Collaborative filtering: Creating the best teams ever

Graduate Intern

February 16, 2017

10 min read

Watch Maurits van der Goes' presentation on how to use collaborative filtering to develop effective graph algorithms

Editor’s Note: This presentation was given by Maurits van der Goes at GraphConnect Europe in April 2016. Here’s a quick review of what he covered:

–

What we’re going to be talking about today how to use collaborative filtering to provide effective recommendations:

The last couple of months I’ve been working to create a graph recommendation system for the company Part-Up to help people build the best virtual teams possible.

Why do we need virtual teams?

What is Part-Up, and why do we need a recommendation system?

Consider office spaces from about 100 years ago, which consisted of islands of people at individual desks with little communication. This no longer works today, for both economic and personal reasons. We are moving away from hierarchical company structures towards flat structures, we are focusing our specialization in one area, and we are cooperating with other organizations.

Workers don’t want to have to show up at nine o’clock sharp, and may not even want to come into the office at all and work from home or while on holiday. This allows companies to keep up with intense global competition by increasing speed and flexibility.

To operate within these new economic and organizational models, you need a new platform — and that’s where Part-Up comes in. Imagine that you don’t have a fixed function or department, and you can do whatever you want from wherever you want. Part-Up provides the marketplace to find and form any team you need.

We founded the company one-and-a-half years ago, and we launched the platform in August. There are currently a number of public teams that anyone can join, but you first start by supporting the team, then becoming a contributor, and then becoming a partner. You can compare this to GitHub, which has a similar model. And while anyone can start with public teams, you can also create a private team for your own organization for a small fee.

Once you’re in a team, you can see the other activities and colleagues associated with it. There is no team leader; everyone is equal and you cooperate and organize yourselves.

But this is where a challenge arises. If there are over 400 available public teams, which one should you pick? Netflix did an analysis that showed if you have a large number of movie options, people will only check a total of 10 to 20 movie titles – but only three in detail. And the person doesn’t find a movie within that selection that they want to watch, they’ll drop out and never come back.

So we don’t want our users to have to search through hundreds of teams; we want to serve people one team that perfectly matches their interests, ambitions and moods. This is why we started developing a recommendation engine.

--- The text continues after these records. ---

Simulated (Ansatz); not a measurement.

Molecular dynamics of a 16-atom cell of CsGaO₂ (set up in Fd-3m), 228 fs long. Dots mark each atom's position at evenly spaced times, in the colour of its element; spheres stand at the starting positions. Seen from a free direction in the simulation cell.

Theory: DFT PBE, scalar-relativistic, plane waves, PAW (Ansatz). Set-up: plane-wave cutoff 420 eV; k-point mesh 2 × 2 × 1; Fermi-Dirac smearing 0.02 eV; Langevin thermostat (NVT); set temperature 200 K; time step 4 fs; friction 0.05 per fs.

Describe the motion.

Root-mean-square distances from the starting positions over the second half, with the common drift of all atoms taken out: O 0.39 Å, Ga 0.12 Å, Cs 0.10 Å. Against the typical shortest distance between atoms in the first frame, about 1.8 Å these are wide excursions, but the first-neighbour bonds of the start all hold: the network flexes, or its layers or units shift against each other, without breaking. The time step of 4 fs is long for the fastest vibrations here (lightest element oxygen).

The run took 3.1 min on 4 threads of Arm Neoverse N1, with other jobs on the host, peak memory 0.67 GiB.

How to develop a graph recommendation engine

System architecture

Below is our current system architecture:

Systems architecture for part-up includes Java, MongoDB, Meteor, GraphAware, Neo4j and Scala

Our website runs on Meteor which works with MongoDB, and we chose to use a hybrid database structure, so MongoDB has all the content for the website but no recommendations. As we all know, Neo4j does a great job walking query paths, which it does much faster than MongoDB.

For this reason, recommendations are calculated in Neo4j and stored in MongoDB. When I request a recommendation via the API, it relies on JCypher to work with Neo4j and retrieve an ID. This picture is then colored in with information from MongoDB.

We create the recommendations with GraphAware, which has a really nice recommendation framework that allows you to specify and customize graph algorithms without having to build an entire framework. The GraphAware team has been really supportive, and I really like their product. The last piece of our system architecture is the Java Importer, which we used to get all of our old data into Neo4j.

Data model

Below is the logical data model that we use in Neo4j:

I dropped all of the properties for the example, but we have a user which can hold strengths just like a profile. A user is active in a team and a part of a network, all of which are located in a city that is located within a country.

This is what my network looks like in Neo4j:

I’m quite active in a lot of teams (pink nodes), which are connected to networks (yellow nodes). We already know that it’s easy to walk these paths in Neo4j to get recommendations for new teams.

Below is the setup we are using in GraphAware. I’ve added a number of modules:

Next we check with the blacklist to see if there are any recommendations for teams that you are already on. We post produce these, meaning we tweak the results a bit within the post processor.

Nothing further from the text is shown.